Why Your Software Company Should Embrace Embedded B2B Payments

Every business needs the ability to process payments. For SaaS businesses and ISVs, that means taking payments through software, likely some form of embedded B2B payments. Fortunately, there are plenty of choices, and most ISVs and SaaS businesses can look for the options that fit the best. That means looking beyond generic payment solutions for those that provide some form of added value. Payments may seem like a cost center, but are actually key to additional revenue streams, profitability, efficiency, and competitive advantage, especially for SaaS businesses. In contrast, a generic solution ties you to the structure, procedures, and monetization (or lack thereof) of a third-party provider.

You need payments — but what is the best choice?

It’s easy to understand that you need an online payment solution, but harder to pick the right one. The question is whether you go with a generic online payment solution or choose embedded B2B payments because of the built-in advantages for SaaS businesses and ISVs. 

A generic solution will be easy to implement and will do the job. Transactions will get processed, and eventually, payments will flow to the right people. But what are the up-front and recurring costs, and is there any way to recoup some or all of them?

There are undoubtedly some benefits to going this route, but they are primarily around speed and ease of implementation, and even there, the benefits are likely to be minor.  Plus, you have to deal with some of the disadvantages, like a disconnect for your users with the potential for redirects, a different user interface for payment flow, and greater difficulty connecting data between systems.

It turns out that the slightly more advanced embedded online payment solutions are better for B2B and especially vertical SaaS and ISV businesses. You will get more control over the implementation, the customization, the way payments are integrated and most importantly, over the monetization and revenue.

Why are embedded B2B payments better?

With businesses that are utilizing a single SaaS solution to run most of their business (as is the case with the vertical SaaS market), SaaS has a great opportunity. By the end of 2024, 78% of small businesses are expected to use some SaaS product. Vertical SaaS is making inroads across the board because the specialization provided is strongly appealing to the businesses a vertical SaaS provider is targeting. 

If you choose to embed payments, you can “lock in” customers before they go to another provider. It is an easy decision for them because they only have one provider to deal with, not multiple, and they are strongly incentivized to stick both with your payment offering and your core offering, reducing churn. Let’s take a look at the specific advantages that an embedded B2B payments solution can offer you.

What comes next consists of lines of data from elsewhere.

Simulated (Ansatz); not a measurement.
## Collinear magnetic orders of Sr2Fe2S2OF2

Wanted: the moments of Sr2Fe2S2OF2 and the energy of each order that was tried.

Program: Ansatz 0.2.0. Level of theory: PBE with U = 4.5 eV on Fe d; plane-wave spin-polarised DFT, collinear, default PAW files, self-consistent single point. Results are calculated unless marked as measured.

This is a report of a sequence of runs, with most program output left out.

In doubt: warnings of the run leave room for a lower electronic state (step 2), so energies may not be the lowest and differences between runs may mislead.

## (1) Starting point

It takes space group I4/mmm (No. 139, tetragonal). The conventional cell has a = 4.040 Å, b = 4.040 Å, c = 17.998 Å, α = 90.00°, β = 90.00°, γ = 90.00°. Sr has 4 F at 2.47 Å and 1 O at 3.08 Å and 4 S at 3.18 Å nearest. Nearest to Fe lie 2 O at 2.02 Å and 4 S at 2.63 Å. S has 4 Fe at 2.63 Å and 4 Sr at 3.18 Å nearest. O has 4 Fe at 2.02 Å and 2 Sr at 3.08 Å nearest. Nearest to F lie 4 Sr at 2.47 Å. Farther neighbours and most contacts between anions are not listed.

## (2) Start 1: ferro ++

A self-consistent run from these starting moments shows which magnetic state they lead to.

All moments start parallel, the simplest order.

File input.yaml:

Advantages of embedded B2B payments

Revenue Stream: The primary advantage of embedded payment technology over other payment solutions is that by implementing them, you also add a new revenue stream to your business.  You get control over transaction fee markup that gets charged to your customers while retaining a portion of that transaction fee for your own business. Several B2B SaaS businesses have substantially increased revenues from payments — by well over 50% in some cases. 

Improved Customer Experience: For many ISVs and SaaS businesses, the primary advantage of an embedded payment solution is not just the added revenue but the control over customer experience and user interface. Embedded payments APIs give you the ability to fit payment flows into existing customer interaction flows seamlessly, making payments frictionless and easier for the customer, which increases transaction volume and reduces abandonment and friction. The other user experience advantage is the ability to control the brand presentation and consistency, making for a more unified user experience and an increased level of confidence in the brand.

Improved Retention: By keeping payments as part of your software’s experience and flow, you reduce the number of touchpoints and different entities your customer has to interact with, and by improving the customer experience, you also make your software more attractive. The net result is improved customer retention and less churn.

Increased Valuation: Although SaaS and ISV business valuations based on earnings multiples have fallen recently, it’s still a common way to evaluate SaaS businesses. Current valuations are around 6 to 7 times revenue, and in some cases, it is over 10x. That means by increasing revenue using embedded payments, you are also substantially increasing the valuation of your company.

Conclusion

Although it’s easy to plug in a generic payment solution, you should look beyond that and seriously consider embedding payments, especially for B2B and SaaS or ISV businesses. You gain substantial benefits for a very minor increase in complexity and developer lift.